Wiki2
MapReduce

Map Reduce Study in Haskell

I was preparing for a course in Big Data where the first session was related to Map Reduce methods.

After reading the famous Google paper (below). I had to make an example in Haskell.

It is not parallel in any way, but helps me understand the principles. The mapReduce function could be modified to allow parallel execution.


module Main (main) where

import Data.List

type Name = String      -- named types
type Document = String
type AWord = String
type Count = Int

-- Return word frequency in a single document
myMap :: (Name, Document) -> [(AWord, Count)]
myMap (n, d) = map (\g -> (head g, length g)) $ group $ sort $ words d

-- Summarize word count of a word from a set of documents
myReduce :: (AWord, [Count]) -> (AWord, Count)
myReduce (w, cs) = (w, sum cs)

-- Map reduce function with implicit reference to map/reduce functions
mapReduce :: [(Name, Document)] -> [(AWord, Count)]
mapReduce ds = map myReduce itermediate where
  itermediate = map (\g -> (fst $ head g, map snd g))
              $ groupBy equalKey $ sortBy compareKey $ concat $ map myMap ds

-- Helper: Determine if a key/value tuple has equal keys
equalKey :: (Eq k) => (k, v) -> (k, v) -> Bool
equalKey a b = (fst a) == (fst b)

-- Helper: Determine if a key/value tuple has equal keys
compareKey :: (Ord k) => (k, v) -> (k, v) -> Ordering
compareKey a b = (fst a) `compare` (fst b)

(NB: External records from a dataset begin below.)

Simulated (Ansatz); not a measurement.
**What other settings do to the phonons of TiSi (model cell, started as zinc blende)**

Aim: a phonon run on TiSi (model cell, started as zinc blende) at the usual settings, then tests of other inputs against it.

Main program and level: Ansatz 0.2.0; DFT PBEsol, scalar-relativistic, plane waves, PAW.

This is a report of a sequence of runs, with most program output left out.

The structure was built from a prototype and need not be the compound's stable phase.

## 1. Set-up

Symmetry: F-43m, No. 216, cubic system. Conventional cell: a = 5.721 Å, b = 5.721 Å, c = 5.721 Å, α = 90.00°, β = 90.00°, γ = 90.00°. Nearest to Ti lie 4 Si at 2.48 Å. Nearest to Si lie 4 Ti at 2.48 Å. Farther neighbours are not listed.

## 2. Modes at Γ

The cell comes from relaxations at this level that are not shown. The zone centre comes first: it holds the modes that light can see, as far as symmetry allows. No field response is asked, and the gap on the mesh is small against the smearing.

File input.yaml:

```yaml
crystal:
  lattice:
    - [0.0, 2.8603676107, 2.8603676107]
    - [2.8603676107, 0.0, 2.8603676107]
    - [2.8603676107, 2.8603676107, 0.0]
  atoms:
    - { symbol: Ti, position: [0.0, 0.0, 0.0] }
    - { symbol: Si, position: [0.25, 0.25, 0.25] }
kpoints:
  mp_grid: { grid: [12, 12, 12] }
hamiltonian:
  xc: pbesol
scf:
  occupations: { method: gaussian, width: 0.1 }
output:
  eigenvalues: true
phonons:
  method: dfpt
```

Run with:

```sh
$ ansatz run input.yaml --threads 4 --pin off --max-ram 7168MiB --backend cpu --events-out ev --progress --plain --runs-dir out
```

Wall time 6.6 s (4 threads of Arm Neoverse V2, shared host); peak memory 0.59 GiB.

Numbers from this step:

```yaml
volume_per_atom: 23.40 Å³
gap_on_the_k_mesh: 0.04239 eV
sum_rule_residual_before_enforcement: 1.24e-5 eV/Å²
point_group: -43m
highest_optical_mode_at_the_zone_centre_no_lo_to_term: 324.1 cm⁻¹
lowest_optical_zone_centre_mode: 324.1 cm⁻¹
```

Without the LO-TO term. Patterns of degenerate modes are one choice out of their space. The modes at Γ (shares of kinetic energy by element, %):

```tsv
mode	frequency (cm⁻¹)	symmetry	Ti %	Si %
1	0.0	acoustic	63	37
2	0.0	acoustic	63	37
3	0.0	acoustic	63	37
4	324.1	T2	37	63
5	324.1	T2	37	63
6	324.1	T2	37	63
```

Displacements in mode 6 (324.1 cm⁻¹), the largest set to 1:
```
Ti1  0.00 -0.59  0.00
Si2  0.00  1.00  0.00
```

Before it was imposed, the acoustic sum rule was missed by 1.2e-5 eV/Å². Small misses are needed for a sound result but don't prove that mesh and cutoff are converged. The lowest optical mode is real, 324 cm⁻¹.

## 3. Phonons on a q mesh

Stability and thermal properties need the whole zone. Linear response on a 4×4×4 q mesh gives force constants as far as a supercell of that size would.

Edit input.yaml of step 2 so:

docs = "Provide the best development platform possible. Provide full source access to developers and users, including the ability to look at CVS tree changes directly. Users can even look at our source tree and changes directly on the web!"
     : "Integrate good code from any source with acceptable licenses. ISC or Berkeley style licences are preferred, the GPL is not acceptable when adding new code, NDAs are never acceptable. We want to make available source code that anyone can use for ANY PURPOSE, with no restrictions. We strive to make our software robust and secure, and encourage companies to use whichever pieces they want to. There are commercial spin-offs of OpenBSD."
     : "Pay attention to security problems and fix them before anyone else does. (Try to be the #1 most secure operating system.)"
     : "Greater integration of cryptographic software. OpenBSD is developed and released from Canada and due to Canadian law it is legal to export crypto to the world (as researched by a Canadian individual and as documented in the Export Control list of Canada)."
     : "Track and implement standards (ANSI, POSIX, parts of X/Open, etc.)"
     : "Work towards a very machine independent source tree. Support as many different systems and hardware as feasible."
     : []

files = map (("doc" ++) . show) [1..]

main :: IO ()
main = putStrLn $ concat $ map (\(w,c) -> w ++ " : " ++ show c ++ "\n")
     $ mapReduce (zip files docs)